When a programmer breaks from the team, the work they contribute may or may not be better, but it definitely kicks up the complexity by a notch or two. It requires more testing and it hurts the ability to make enhancements, essentially locking in any existing problems. And as I said earlier, it is often no better or worse than what's already there. 

It's ironic to hear programmers justify their deviations as if they were improving things, when experience shows that they are just degenerating the existing work. Once enough of this happens to a big code base it becomes so disorganized that it actually becomes cheaper to completely start over again, tossing out all of that previous effort. Overall the destruction out-weights any contributions.

That's why it is critical to get all of the programmers on the same 'page'. It is a sometimes-painful necessity to allow any large development project to achieve its full potential and it is one of the core ingredients necessary to forming a 'highly effective team'. The latter being one of the keys to building great systems; in that dysfunctional teams always craft dysfunctional software. 

With all of that in mind, there are a couple of 'rules' that are essential for any software project if it wants to be successful. The first is that all of the original programmers for a new project need to come together and spend some time to lay out a thorough and comprehensive set of coding conventions. These should cover absolutely 'everything', and everyone should buy into them before any coding begins. This isn't as difficult as it sounds, since most brand new projects start with very small tiger teams. 

The next rule is that any new programmer has to follow the existing conventions. If they don't they should be removed from the team before they cause any significant problems. It should be non-negotiable.

Now of course, this is predicated on the idea that the original conventions are actually good, but often they are not. To deal with this, a third rule is needed. It is simple idea that anyone at anytime can suggest a change to the existing conventions. For this to come into effect two things are necessary. First, the remaining programmers all need to buy into the change, and second the programmer requesting the change must go back to 'all' existing instances in the code and update them. The first constraint insures that the new change really is better than what is there, while the second one sets a cost for making the change and also insures that everything in the code base remains consistent afterwards (it also teaches people to read code and to refactor).

If teams follow the above rigorously, what happens is that the code base converges onto something organized and well-thought out. It does add some overhead, but a trivial amount relative to a messy disorganized ball of mud. And of course it means that the development project never ends for avoidable internal reasons. 

Monday, October 13, 2014

The Depth of Knowledge

A few decades back, I decided that I wanted to know more about quantum physics. I've always been driven to indulged my curiosity of various disciplines, it's been a rather long-standing obsession since I was a kid. 

I went out to the bookstores (remember those :-) and bought a huge stack of books on what might be best described as the 'philosophy' underpinning quantum physics; stuff like the wave/particle duality and Schrödinger's rather unfortunate cat. It was fun and I learned some interesting stuff. 
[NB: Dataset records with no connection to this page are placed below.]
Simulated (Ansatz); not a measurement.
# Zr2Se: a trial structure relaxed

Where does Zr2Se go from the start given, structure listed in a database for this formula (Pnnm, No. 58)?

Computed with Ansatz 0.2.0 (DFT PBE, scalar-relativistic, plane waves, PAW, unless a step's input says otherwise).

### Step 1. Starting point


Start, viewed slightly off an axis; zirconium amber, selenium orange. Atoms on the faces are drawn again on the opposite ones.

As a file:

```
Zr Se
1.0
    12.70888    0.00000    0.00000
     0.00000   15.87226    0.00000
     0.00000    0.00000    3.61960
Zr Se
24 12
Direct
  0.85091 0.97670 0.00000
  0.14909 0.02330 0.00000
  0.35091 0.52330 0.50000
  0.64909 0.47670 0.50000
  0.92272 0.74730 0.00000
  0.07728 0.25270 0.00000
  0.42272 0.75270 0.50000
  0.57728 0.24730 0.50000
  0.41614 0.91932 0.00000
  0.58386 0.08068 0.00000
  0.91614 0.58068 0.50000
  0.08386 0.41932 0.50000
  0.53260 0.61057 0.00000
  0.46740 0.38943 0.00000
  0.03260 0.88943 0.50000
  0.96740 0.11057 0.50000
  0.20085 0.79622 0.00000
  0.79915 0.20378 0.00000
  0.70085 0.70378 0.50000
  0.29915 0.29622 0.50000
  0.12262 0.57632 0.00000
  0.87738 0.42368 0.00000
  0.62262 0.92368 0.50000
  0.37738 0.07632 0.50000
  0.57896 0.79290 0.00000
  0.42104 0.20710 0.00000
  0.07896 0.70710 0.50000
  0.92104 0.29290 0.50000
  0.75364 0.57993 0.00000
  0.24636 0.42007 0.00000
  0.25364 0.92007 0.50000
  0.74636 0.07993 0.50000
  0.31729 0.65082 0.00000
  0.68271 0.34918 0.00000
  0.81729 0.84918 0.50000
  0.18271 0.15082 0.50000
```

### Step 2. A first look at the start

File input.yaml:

I'm fairly comfortable with a wide range of mathematics, so I bought a book called Quantum Theory by David Bohm. The first chapter 'The Origin of the Quantum Theory' nearly killed me. I was so hopelessly lost by the first sixteen pages. I'm sure if I dedicated years to studying, I could at least glean 'some' knowledge from that tome, but it was likely that it just wasn't possible to get there as a hobby.

Knowledge has both breadth and depth. That is, there is a lot of stuff to know, but getting right down into the nitty gritty details can be quite time-consuming as well. Remembering a long series of definitions and facts is useful, but knowing them doesn't necessarily help one to apply what they've memorized. Knowledge is both memory and understanding. My leap into quantum physics is a great example, I learned enough to chat about it lightly at a party but not enough to actually apply it to anything useful, not even chatting to an actual quantum physicist. I got a very shallow taste of the higher level perspective, but even after all those books I still didn't really understand it.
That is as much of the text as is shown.